Highly Customizable Program: I love how at the GSB you have a lot of freedom to craft your own curriculum. There are no required majors.
Life Fit
In my previous dispatch from Stanford, I sort of intimated that the Stanford campus and Palo Alto, while nice, weren’t exactly electrifying me. I still stand by that statement. I like campuses that are more urban and better integrated into an urban context. I also noted that while I have no doubt that Stanford students are every bit as intelligent as students at any campus in the world, I didn’t feel the intense intellectual energy I felt at Harvard, MIT, Yale, or Oxford. I didn’t see a lot of independent bookstores or people from all over the world converging in one place giving you the feeling that you are in a big, brilliant, cosmopolitan melting pot. Perhaps I just missed it, but there’s no way you could miss it at the other schools I mentioned.

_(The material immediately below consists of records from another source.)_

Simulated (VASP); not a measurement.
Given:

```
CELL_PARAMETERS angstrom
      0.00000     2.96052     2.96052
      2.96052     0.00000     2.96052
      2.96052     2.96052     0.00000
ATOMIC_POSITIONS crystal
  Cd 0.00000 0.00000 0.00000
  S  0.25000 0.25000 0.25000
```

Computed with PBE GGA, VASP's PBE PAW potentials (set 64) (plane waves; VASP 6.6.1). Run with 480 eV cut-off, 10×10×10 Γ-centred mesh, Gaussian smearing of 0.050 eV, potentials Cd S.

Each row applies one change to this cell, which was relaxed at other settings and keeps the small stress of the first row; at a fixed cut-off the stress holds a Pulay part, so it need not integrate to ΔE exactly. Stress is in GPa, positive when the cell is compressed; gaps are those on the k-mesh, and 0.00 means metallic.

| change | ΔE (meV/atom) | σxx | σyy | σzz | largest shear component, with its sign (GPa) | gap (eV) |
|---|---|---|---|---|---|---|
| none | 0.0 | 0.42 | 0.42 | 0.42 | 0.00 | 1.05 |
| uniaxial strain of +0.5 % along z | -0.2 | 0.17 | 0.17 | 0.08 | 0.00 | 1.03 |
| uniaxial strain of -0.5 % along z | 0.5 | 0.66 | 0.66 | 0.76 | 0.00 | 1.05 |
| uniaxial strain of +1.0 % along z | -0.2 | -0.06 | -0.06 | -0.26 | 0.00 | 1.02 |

While I love the feel/energy of the schools I mentioned above and would ideally like to have it at my school of choice, Stanford offers many alternative attractions, chief of which is its climate. Sure it rained most of the time we were in Palo Alto, but the temperature never went below 50 degrees while we were there, whereas in Chicago it was somewhere in the 20s. In Palo Alto’s mild climate, I would have the ability to exercise outside every day. Throw in the fact that within an hour you can go from mountain to beach to redwood forest, and that there are many excellent farmers markets nearby, and I’m nearly ready to pack my bags. The ability to drive to San Francisco or Berkeley and quickly fulfill my jonesing for a gritty, urban, intellectually-vibrant setting may be all I need to rip up and throw away the applications for the other b-school I’ve been considering. Time will tell. My next school visit is to Columbia the Thursday before Symposium. I’ll keep you posted!